Marie-Anne Azar Ward reflects on being Lebanese-American

Marie-Anne Azar Ward (Photo provided)

JAY — As two worlds collided, Marie-Anne Azar Ward reached for the pen. What resulted was a heartfelt essay about living in the Adirondacks with Lebanese roots.

Since George Floyd’s murder in Minneapolis on May 26, Americans have been having serious discussions regarding diversity while the Black Lives Matter movement continues to fight systemic racism in the United States. The tension in Adirondack communities has also been high, as racist graffiti was found in Saranac Lake, making Adirondack Diversity Initiative Director Nicole Hylton-Patterson feel unsafe, prompting her to move outside the village.

Then on Aug. 4, a powerful blast at the port of Beirut, Lebanon, killed more than 170 people and injured thousands, thrusting the country into further political turmoil.

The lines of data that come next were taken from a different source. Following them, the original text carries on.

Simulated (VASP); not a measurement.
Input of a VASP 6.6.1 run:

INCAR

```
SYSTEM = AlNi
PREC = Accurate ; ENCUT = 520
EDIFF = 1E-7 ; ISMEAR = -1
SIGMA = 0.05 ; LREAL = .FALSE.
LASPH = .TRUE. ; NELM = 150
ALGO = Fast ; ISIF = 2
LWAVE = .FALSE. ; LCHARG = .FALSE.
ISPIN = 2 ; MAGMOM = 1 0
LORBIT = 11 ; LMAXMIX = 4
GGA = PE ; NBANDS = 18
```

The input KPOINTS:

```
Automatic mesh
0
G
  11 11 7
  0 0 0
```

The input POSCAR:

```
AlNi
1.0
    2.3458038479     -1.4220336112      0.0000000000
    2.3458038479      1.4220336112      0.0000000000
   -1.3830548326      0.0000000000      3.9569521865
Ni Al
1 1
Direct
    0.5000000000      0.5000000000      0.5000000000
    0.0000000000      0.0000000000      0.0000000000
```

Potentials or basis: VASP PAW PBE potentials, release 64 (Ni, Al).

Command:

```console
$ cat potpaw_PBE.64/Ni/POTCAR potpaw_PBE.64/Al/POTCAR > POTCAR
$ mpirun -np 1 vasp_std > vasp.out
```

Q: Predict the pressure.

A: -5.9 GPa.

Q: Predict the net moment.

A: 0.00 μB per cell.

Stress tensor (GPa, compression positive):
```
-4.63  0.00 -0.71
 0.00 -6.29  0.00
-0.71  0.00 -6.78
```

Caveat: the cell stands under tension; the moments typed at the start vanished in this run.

For Azar Ward, who grew up in Plattsburgh with parents of Lebanese descent in a mostly white city, the emotions of these summer events led her to vent … in a journal-like essay.

“Today, I am in a quandary,” she wrote. “I am envious of correspondents based in Beirut to report on the news pouring out of Syria and Iraq. I regret not honing my language (not to mention, cooking) skills. I wonder who I am.”

Azar Ward is the daughter of Dr. Massoud Azar, a Plattsburgh neurologist born in Egypt to Lebanese parents, and Amal Azar, born in Beirut. She is a 1984 graduate of St. Johns Academy and earned a bachelor’s degree in English at St. Michael’s College in Colchester, Vermont, in 1988. She married Jeffrey Ward, of Jay, in May 1995 and moved to his hometown. They have twin daughters who just graduated from Keene Central School.

“In a small town in the Adirondacks, I appear exotic, one of a handful of women with black hair and olive skin,” she wrote. “But, I feel like a cheat, getting by on token ‘foreign-ess’ when I have barely kept traditions alive.”

In an exclusive interview with the Lake Placid News on Tuesday, Aug. 18, Azar Ward shared some background about why she wrote the essay and what it means to her.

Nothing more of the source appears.